Mathematical Foundation

Complete mathematical specification for the harmonic-preserving frequency shifter.

1. Core Concepts

Frequency Shifting vs Pitch Shifting

Frequency Shifting (Linear)

$$f_{\text{out}} = f_{\text{in}} + \Delta f$$

  • Adds/subtracts fixed Hz offset
  • Destroys harmonic relationships
  • Creates metallic/inharmonic sounds

Pitch Shifting (Multiplicative)

$$f_{\text{out}} = f_{\text{in}} \times r$$

  • Scales by ratio
  • Preserves harmonic relationships
  • Changes perceived pitch

Our Hybrid Approach:

  1. Apply frequency shift in spectral domain
  2. Quantize shifted frequencies to musical scale
  3. Preserve harmonic coherence through phase vocoder

2. Short-Time Fourier Transform (STFT)

Forward Transform

For audio signal $x[n]$, apply windowed FFT:

\[X[k, m] = \sum_{n=0}^{N-1} x[n + mH] \cdot w[n] \cdot e^{-j\frac{2\pi kn}{N}}\]

Where:

Magnitude and Phase

\[|X[k, m]| = \sqrt{\text{Re}(X)^2 + \text{Im}(X)^2}\] \[\phi[k, m] = \arctan2\left(\text{Im}(X), \text{Re}(X)\right)\]

Frequency Resolution

\[\Delta f = \frac{f_s}{N}\] \[f[k] = k \cdot \Delta f\]
Example: At $f_s = 44100$ Hz with $N = 4096$: $$\Delta f = \frac{44100}{4096} \approx 10.77 \text{ Hz/bin}$$

3. Frequency Shifting

Linear Shift Operation

For each frequency bin $k$ at frequency $f[k]$:

\[f_{\text{shifted}}[k] = f[k] + \Delta f_{\text{shift}}\] \[k_{\text{new}} = \text{round}\left(\frac{f_{\text{shifted}}[k]}{\Delta f}\right)\]

Magnitude Redistribution

When multiple bins map to the same target (energy conservation):

\[|Y[k_{\text{target}}]| = \sqrt{\sum_{i} |X[k_{\text{source},i}]|^2}\]
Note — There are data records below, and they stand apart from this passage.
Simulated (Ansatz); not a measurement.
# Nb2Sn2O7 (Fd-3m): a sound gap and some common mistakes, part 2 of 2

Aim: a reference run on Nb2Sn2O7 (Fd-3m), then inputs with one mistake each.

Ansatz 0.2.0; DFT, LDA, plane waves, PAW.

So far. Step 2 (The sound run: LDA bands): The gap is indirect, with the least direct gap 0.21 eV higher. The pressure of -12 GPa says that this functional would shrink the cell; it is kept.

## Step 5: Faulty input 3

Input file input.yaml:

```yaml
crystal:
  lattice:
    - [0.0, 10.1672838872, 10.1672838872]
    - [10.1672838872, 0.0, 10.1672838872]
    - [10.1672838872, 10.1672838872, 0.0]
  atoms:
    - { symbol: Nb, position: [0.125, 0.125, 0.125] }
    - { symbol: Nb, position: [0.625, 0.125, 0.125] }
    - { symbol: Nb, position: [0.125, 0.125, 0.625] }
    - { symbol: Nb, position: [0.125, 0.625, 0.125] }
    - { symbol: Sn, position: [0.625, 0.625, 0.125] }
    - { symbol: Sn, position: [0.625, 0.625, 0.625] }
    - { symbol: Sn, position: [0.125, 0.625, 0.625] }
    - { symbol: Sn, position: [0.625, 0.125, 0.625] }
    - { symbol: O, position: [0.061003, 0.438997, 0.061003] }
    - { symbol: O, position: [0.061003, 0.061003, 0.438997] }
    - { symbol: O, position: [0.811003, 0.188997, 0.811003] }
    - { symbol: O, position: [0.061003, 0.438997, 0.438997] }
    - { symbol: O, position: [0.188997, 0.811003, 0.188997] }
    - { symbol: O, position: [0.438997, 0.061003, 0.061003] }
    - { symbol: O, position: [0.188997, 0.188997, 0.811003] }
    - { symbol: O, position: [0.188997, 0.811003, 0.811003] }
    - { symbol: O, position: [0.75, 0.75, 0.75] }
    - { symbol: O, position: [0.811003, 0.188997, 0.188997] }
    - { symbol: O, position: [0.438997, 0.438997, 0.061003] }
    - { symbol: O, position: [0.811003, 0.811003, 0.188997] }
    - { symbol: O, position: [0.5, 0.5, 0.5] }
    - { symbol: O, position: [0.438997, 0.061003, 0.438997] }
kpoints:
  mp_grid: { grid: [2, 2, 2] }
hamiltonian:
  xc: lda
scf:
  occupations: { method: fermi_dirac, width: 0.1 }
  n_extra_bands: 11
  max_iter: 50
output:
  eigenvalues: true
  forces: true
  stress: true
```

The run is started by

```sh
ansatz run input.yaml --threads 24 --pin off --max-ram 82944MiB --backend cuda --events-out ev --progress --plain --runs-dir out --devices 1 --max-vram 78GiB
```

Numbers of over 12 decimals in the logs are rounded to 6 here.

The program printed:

This maintains RMS power via Parseval’s theorem.


4. Musical Quantization

Frequency to MIDI Conversion

\[\text{MIDI} = 69 + 12 \cdot \log_2\left(\frac{f}{440}\right)\]

Where:

Scale Quantization Algorithm

Given scale degrees $S = {s_0, s_1, …, s_n}$ relative to root:

\[\text{relative} = (\text{MIDI} - \text{root}) \mod 12\] \[\text{closest} = \arg\min_{s \in S} \left| \text{relative} - s \right|\] \[\text{octave} = \left\lfloor \frac{\text{MIDI} - \text{root}}{12} \right\rfloor\] \[\text{MIDI}_{\text{quantized}} = \text{root} + \text{octave} \times 12 + \text{closest}\]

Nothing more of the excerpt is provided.